The fun of webfeeds
In the link menu of my web site has appeared a new section called blogroll. It is a nice little consequence of a new way I read web sites: I use webfeeds.
For an introduction on webfeeds see here. In short, a webfeed is a way for a web site to continuously “feed” you announcements of their latest content. Concretely, it is a file on the site that lists the latest content and that is regularly pulled by your webfeed program.
To read webfeeds, you can use a desktop program. RSS Bandit is one on Windows. Firefox also has a webfeed reader as an extension. I started to use a plugin to Outlook that made feeds look like email. It’s a nice program, but at some point it made Outlook unstable, so I looked for something else. I tried a standalone client software, RSS Bandit, but it was a pain to reconfigure the proxy settings between work and home (I use the same laptop at work and at home). Plus I didn’t like having another application all the time open.

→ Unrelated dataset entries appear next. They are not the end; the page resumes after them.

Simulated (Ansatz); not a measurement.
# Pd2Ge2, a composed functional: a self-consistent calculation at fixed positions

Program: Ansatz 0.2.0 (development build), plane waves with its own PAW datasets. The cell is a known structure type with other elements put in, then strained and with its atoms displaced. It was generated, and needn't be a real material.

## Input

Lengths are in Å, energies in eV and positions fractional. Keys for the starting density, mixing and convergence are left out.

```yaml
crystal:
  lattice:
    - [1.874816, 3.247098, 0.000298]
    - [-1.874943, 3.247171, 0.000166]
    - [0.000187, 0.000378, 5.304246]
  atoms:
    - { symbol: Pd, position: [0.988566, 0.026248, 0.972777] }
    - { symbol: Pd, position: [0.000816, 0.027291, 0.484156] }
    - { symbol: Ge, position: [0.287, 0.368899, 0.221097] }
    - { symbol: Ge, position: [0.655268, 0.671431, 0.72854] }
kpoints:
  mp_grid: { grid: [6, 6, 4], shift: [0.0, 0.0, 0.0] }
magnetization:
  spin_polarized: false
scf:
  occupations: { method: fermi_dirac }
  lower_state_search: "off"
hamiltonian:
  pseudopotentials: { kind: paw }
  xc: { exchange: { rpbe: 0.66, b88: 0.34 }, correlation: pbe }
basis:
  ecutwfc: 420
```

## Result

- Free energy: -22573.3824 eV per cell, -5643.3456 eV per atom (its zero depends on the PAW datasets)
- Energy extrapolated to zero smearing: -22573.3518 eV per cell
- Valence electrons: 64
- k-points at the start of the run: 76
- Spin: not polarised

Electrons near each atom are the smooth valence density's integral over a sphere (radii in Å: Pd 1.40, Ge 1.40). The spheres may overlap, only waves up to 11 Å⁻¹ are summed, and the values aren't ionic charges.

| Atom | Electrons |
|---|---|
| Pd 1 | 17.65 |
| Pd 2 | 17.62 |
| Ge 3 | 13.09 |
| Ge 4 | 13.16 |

Then I fall on Bloglines, which is a web site that offers a webfeed reader online. It’s really great. The interface is simple and fast. It allows staying in Firefox, which is nice because Firefox is very comfortable to use. Also, standalone readers generally use Internet Explorer for rendering HTML, which I prefer to avoid knowing the security problems of IE.
Bloglines has other great features. It can publish the list of feeds in your own web site - a blogroll - as I do here. It is also possible to make some part of your feed public for other people to see what you are reading, see my one here. It is a good way to try out Bloglines interface.